MAT187 L21 - Improper Integrals with Unbounded Integrands

Improper Integrals with Unbounded Integrands

Last lecture discussed integrals whose functions become smaller and smaller as they approach infinity, and in some (but not all) of these cases, the integrals are finite as the upper bounds approached infinity.
Now consider a function that approaches infinity as it approaches a specific x-value, such as $f (x) = \frac{1}{\sqrt{x}}$ .

We want to find the integral $\int_{0}^{1} \frac{1}{\sqrt{x}} d x$ . However, $0$ is not defined in the function, so we can't really do that. Thus, we can evaluate the limit as the lower bound approaches 0, from the positive end. This gives us:

$lim_{n \to 0^{+}} \int_{n}^{1} \frac{1}{\sqrt{x}} d x = lim_{n \to 0^{+}} (2 \sqrt{x}) |_{n}^{1} = 1$

Formal definition of improper integrals with unbounded integrands

For a function $f (x)$ , which is continuous on $(a, b]$ where $a, b \in R$ , with an infinite discontinuity at $x = a$ , we can evaluate:
$\int_{a}^{b} f (x) d x = lim_{n \to a^{+}} \int_{n}^{b} f (x) d x$

If the limit exists, we know that the integral converges.
If it doesn't, we know that the integral diverges.

Common Error: Cancelling Infinities

As with improper integrals with infinite bounds, we cannot simply "cancel" infinities; that is, if we have a function that is symmetric on both sides and approaches infinity when approaching a point from both sides, we can't simply cancel both sides of the function.

Example

Consider the following function:

\int_{- 1}^{1} \frac{1}{x} d x = (\ln | x |) |_{- 1}^{1} \neq \ln | 1 | - \ln | - 1 |

You absolutely cannot evaluate the integral as normal here, as that would essentially be adding infinities. Instead, use limits.
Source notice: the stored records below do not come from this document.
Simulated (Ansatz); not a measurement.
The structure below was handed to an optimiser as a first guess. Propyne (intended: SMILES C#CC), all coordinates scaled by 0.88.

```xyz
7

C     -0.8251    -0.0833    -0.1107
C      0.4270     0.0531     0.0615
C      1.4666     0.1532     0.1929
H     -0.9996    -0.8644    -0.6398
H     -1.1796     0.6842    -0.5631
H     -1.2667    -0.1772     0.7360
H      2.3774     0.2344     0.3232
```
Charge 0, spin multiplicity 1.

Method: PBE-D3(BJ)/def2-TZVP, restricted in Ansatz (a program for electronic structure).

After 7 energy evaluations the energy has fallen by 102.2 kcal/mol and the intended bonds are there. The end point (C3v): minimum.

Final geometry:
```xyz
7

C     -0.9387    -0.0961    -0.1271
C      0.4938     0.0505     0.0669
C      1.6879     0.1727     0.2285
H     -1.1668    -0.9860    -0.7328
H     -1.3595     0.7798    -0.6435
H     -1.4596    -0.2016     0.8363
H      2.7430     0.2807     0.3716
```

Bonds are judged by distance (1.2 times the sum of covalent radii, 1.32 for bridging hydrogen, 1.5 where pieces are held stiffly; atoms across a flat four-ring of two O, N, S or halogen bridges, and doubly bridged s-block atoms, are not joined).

lim_{n \to 0^{+}} \int_{n}^{1} \frac{1}{x} d x + lim_{n \to 0^{-}} \int_{- 1}^{n} \frac{1}{x} d x = lim_{n \to 0^{+}} (\ln | x |) |_{n}^{1} + lim_{n \to 0^{-}} (\ln | x |) |_{- 1}^{n}

This results in multiple infinities. This fact in itself is enough to justify divergence.

Even though we get "negative" infinity and "positive" infinity, we absolutely cannot perform algebra on these infinities. Thus, it diverges.